As I said in my piece on “The Nameless City”, it is pointless to try and draw a line in the sand between Dreamlands and Mythos stories as all of these stories were written within a couple of years of each other and Lovecraft evidently spent those years dashing back and forth across the line with armfuls of shared material. Even If we accept the (logical, reasonable, righteous, and correct) view that mythos cosmic horror stories are the ‘mature’ Lovecraft while the Dreamlands stories are a load of juvenile pastiches written by an author who was still trying to find his own distinctive voice, then we must think of late ‘teens and early ‘20s as the era of ‘two steps forward, one step back’ as every break with the practices and formulae developed during the Dreamlands years is immediately followed by a return to more comfortable creative ground. So were those Lovecraft nerds recognising a line drawn in the sand by changes in Lovecraft’s thinking or were they doing the critical equivalent of looking out a window onto the pouring rain and going ‘I think it might be lightening up’.

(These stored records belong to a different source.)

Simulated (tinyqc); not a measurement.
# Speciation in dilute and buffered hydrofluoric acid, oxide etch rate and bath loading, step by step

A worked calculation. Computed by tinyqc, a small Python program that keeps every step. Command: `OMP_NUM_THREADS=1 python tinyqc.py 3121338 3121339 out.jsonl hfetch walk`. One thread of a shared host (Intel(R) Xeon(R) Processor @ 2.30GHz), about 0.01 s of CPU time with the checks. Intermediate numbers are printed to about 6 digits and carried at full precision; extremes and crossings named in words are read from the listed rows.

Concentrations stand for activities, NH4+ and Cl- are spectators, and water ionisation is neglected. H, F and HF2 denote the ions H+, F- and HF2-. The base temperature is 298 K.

As much I found “The Quest of Iranon” to be the literary equivalent of standing in the pouring rain waiting for a squid-faced bus to turn up, it was undoubtedly comfortable creative ground for Lovecraft: The plot is a re-working of “The White Ship” while the set dressing is the same as that developed in stories like “The Doom that Came to Sarnath” and “Polaris”. In fact, the story even includes references to established named entities including both Sarnath itself and Lomar from “Polaris”.

The plot revolves around a golden-haired youth named Iranon with vine-leaves on his head and purples robes upon his back. He arrives in the city of Teloth and begins telling tales of the city of Aira where he was once a prince. Iranon sings whenever and wherever he can but audiences are less than receptive, some even tell him that his music is an enormous waste of time and he might as well do an apprenticeship as cobbler. Sick burn, don’t give up your day job.

Eventually, Iranon is run out of town and he hooks up with another young man who has been exiled from the city. The boy, named Romnod, suggests that they travel together to the town of Oonai, which Iranon convinces himself is his native town of Aira. The pair take years to complete their journey and upon arriving in Oonai, Iranon is disappointed to learn that he has not in fact returned home. However, because the people of Oonai seem to appreciate Iranon’s music, he agrees to stay.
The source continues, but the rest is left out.